As one court has held, "[g]ood cause" requires a greater showing than "excusable neglect." At a minimum, good cause requires a showing by the moving party of an objectively sufficient reason for extending a deadline such that the deadlines cannot reasonably be met despite the diligence of the party needing the extension. The inquiry focuses on the moving party's reason for requesting the extension.
Pyke v. Cuomo, 2004 WL 1083244, at *2 (N.D.N.Y. May 12, 2004) (internal citations and quotation marks omitted). The Second Circuit has emphasized that "the primary consideration" in determining whether good cause has been shown "is whether the moving party can demonstrate diligence." Kassner v. 2nd Avenue Delicatessen Inc, 496 F.3d 229, 244 (2d Cir. 2007).

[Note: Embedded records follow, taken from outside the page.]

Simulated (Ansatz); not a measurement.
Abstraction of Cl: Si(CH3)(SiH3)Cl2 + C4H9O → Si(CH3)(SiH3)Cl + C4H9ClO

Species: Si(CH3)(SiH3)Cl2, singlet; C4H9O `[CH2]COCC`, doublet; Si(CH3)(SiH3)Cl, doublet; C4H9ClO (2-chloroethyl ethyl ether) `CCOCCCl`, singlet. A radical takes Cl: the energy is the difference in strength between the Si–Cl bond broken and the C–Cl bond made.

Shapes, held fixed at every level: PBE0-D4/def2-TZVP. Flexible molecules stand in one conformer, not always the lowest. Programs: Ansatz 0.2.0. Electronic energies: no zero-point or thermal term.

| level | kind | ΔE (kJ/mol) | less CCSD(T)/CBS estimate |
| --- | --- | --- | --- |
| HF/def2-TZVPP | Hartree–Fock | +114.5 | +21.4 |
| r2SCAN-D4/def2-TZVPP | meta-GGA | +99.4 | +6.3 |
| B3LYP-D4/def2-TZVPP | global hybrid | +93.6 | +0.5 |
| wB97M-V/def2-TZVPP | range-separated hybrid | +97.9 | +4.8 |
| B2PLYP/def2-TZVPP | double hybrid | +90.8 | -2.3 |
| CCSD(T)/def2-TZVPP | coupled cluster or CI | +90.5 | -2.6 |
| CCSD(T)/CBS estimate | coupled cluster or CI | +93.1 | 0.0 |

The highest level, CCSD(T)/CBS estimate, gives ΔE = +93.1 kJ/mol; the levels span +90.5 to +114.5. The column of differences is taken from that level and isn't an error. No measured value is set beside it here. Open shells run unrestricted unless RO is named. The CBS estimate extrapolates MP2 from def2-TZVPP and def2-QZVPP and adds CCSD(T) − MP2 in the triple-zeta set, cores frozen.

Scott's motion to amend was filed more than a year after the deadline passed and came even after summary judgment motions had been filed. Scott has not demonstrated "diligence" during this period. Nor has she attempted to do so. Scott's only explanation for her lateness in seeking to amend the complaint is that her former attorney failed to provide proper representation. See Pl. Mem. at 1-3; Pl. Reply at 4; Egan Aff. ¶¶ 5, 9-10; Scott Aff. ¶¶ 12-15. Thus, Scott contends that her attorney's misconduct provides a sufficient predicate for the late amendment of her complaint. As one case held, however, in considering a similar claim where the more lenient "excusable neglect" standard of Fed. R. Civ. P. 16(b) applied:
Absent extraordinary circumstances, a client assumes the risk of his attorney's actionsand is bound even by the consequences of his attorney's negligence. Chira v. Lockheed Aircraft, Corp., 634 F.2d 664, 666-67 (2d Cir. 1980); Gadsden v. Jones Lang Lasalle Americas, Inc., 210 F. Supp. 2d 430, 436-37 (S.D.N.Y. 2002). Claims by a litigant that he should be excused from his attorney's actions because of alleged fraudulent conduct and disobeyance of the litigant's orders may give rise to a claim for malpractice, but does not constitute an extraordinary circumstance or excusable neglect.
Lastra v. Weil, Gotshal & Manges LLP, 2005 WL 551996, *4 (S.D.N.Y. Mar. 8, 2005; accord McCurry ex rel. Turner v. Adventist Health System/Sunbelt, Inc., 298 F.3d 586, 595 (6th Cir.2002) ("out-and-out lawyer blunders -- the type of action or inaction that leads to successful malpractice suits by the injured client -- do not qualify as . . . .'excusable neglect.'") (interpreting Fed. R. Civ. P. 60(b)(1) (citations omitted).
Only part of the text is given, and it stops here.